Game Types
Bonuses
Slots
More
Online Casinos Poker Bingo Games Lotteries Sports & Racebooks Fantasy Sports Forex Betting Exchanges Spread Betting Binary Options Live Dealers
Weekly Newsletter Online Gaming News Payment Methods Gaming Software Gaming Site Owners Gaming Jurisdictions Edit Preferences Search
 
Bonuses! New games! Gossip! And all the player news you can handle. Sign up NOW!

Related Links

Kwaysser second Hungarian to win WSOP title, $617,214

23 Jun 2010

Valdemar "Luigi" Kwaysser won the $10,000 buy-in Pot-Limit Hold'em World Championship at the World Series of Poker on Wednesday morning. It was the first WSOP bracelet for the resident of Budapest, Hungary, worth $617,214.

Kwaysser became the second Hungarian to win a gold bracelet this year, following Peter Gelencser's victory in the $2,500 Limit Deuce-to-Seven Lowball event, which was played out during the first week of the series. Kwaysser is the third Hungarian to win a WSOP title. The first was Peter Tarply, who was victorious in the Six-Handed No-Limit Hold'em Shootout held last year.

"We help each other a lot," said Kwaysser. "I truly believe that Hungary has done so well, considering the size of the country which is small, because we all stick together, and we learn together, and discuss poker together."

The 26-year old won major tournaments held in Costa Rica and Italy, but this win eclipsed those previous victories, both in terms of prize money and prestige.

Kwaysser studied at the University of Budapest for three years, majoring in economics. He did not graduate, but says he may return to school later. He is active in the Hungarian poker community, writing and teaching poker to new players at an online coaching site.

Following his victory, Kwaysser admitted he does not much play much pot-limit Hold'em.

"I do not know that much about pot-limit Hold'em," said Kwaysser. "I have barely played it. I know the structure and the lack of an ante makes it a much tighter game. In the beginning of the tournament, I played very tight. Then, later, I started to play more hands. People started respecting my raises, and that is how I won some pots. In No-Limit Hold'em tournaments there are usually antes, so you cannot just wait for a hand because you will get blinded out."

Kwaysser is the second Hungarian to win a WSOP title this year.
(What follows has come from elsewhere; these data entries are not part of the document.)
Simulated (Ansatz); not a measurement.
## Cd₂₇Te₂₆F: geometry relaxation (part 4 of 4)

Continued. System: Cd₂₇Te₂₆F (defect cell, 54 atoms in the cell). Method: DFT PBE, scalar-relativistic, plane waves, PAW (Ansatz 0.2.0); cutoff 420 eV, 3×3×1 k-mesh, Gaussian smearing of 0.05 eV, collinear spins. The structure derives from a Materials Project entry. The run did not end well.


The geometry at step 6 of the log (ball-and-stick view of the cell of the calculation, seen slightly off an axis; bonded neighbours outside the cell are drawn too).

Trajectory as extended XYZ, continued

Kwaysser is the second Hungarian to win a WSOP title this year. (photo by GreasieWheels)

As the time passed and Kwaysser became the favorite to win, the Hungarian cheering section swelled to nearly two dozen spectators. The Hungarians chanted and sang songs when Kwaysser won a big pot.

Toronto's Matt Marafioti was the runner up, winning $381,507 for second place. The final hand of the tournament came when Kwaysser was dealt jack-eight of diamonds against Matt Marafioti's king-six of clubs. The flop brought a jack, a six and two clubs, giving both players plenty of reason for hope. Kwaysser's pair of jacks held up, however, as Marafioti was unable to improve.

James Calderaro, from Venice, Fla., was third. Calderaro, who finished 13th in last year's WSOP Main Event, collected $284,845. Konstantine Bucherl, from Regensburg, Germany, finished fourth to win $214,106.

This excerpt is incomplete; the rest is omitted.